2.1 Degree of ownership concentration and merger and acquisition
The level of ownership concentration of a firm varies between dispersed and concentrated. A firm has diffuse ownership when the number of shareholders with voting rights is big and none of these shareholders – individually – holds a significant share of the capital to be able to influence management decisions. In contrast, in a concentrated ownership structure, a single group of shareholders holds the power to control the firm’s strategic decisions (Bebchuck, 1999).
This dichotomy leads to two possible agency problems: firstly, in firms where ownership is dispersed, managers hold the control of the firm and of the strategic decisions, which may not be ultimately oriented toward maximizing the firm’s value. Thus, the separation between ownership and control leads to a possible conflict of interest between shareholders and managers (Jensen & Meckling, 1976). On the other side, a controlling shareholder will have economic incentive to monitor managers’ behavior in such a way that their decisions are oriented to maximize the firm’s value, reducing the agency problem between managers and shareholders. Nevertheless, if there is collusion between managers and controlling shareholders, strategic and investment decisions may not be directly focused at maximizing the value of the firms, but at the personal interests of the controlling shareholders. Therefore, in a concentrated ownership structure, the nature of agency conflict is between the majority and the minority shareholders (Shleifer & Vishny, 1997).

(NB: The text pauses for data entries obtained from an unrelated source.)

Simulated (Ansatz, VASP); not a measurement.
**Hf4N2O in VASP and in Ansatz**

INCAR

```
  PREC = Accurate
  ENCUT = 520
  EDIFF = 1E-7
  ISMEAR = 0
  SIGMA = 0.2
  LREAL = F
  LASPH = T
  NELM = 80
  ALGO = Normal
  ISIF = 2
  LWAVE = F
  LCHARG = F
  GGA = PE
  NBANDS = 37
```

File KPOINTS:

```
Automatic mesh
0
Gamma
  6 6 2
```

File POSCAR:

According to La Porta, Lopez-De-Silanes, Shleifer, and Vishny (1998), a weak institutional system that offers to the minority shareholders less protection is crucial to make the ownership structure of a firm more concentrated because there is a lack of strict standards that may limit manager’s conduct. It was found that when shareholder rights are properly enforced by law, investors are willing to pay more for the assets because they feel safer because profits will be returned in the form of dividends rather than expropriated by managers.
But, what is the implication of concentrated ownership for strategic business decisions? And, more specifically, for the M&A decisions?
To answer these questions, the governance literature proposes two potential effects of controlling shareholders’ decisions in the strategy and performance of firms: the incentive and entrenchment effect (Morck, Shleifer, & Vishny, 1988).
Because controlling shareholders possess most of the firm’s shares, the incentive effect suggests that they will have a greater incentive to invest in projects that offer better economic results to the firm and, so, to minority shareholders too. In theory, the incentive effect would be the most direct route by which shareholders would claim their controlling rights. That can be explained by the fact that controlling shareholders hold a significant share of the firm’s votes and capital, so they have a greater incentive to obtain information and monitor their executives, ensuring that their decisions are always in line with their own goals of maximizing the firm’s value.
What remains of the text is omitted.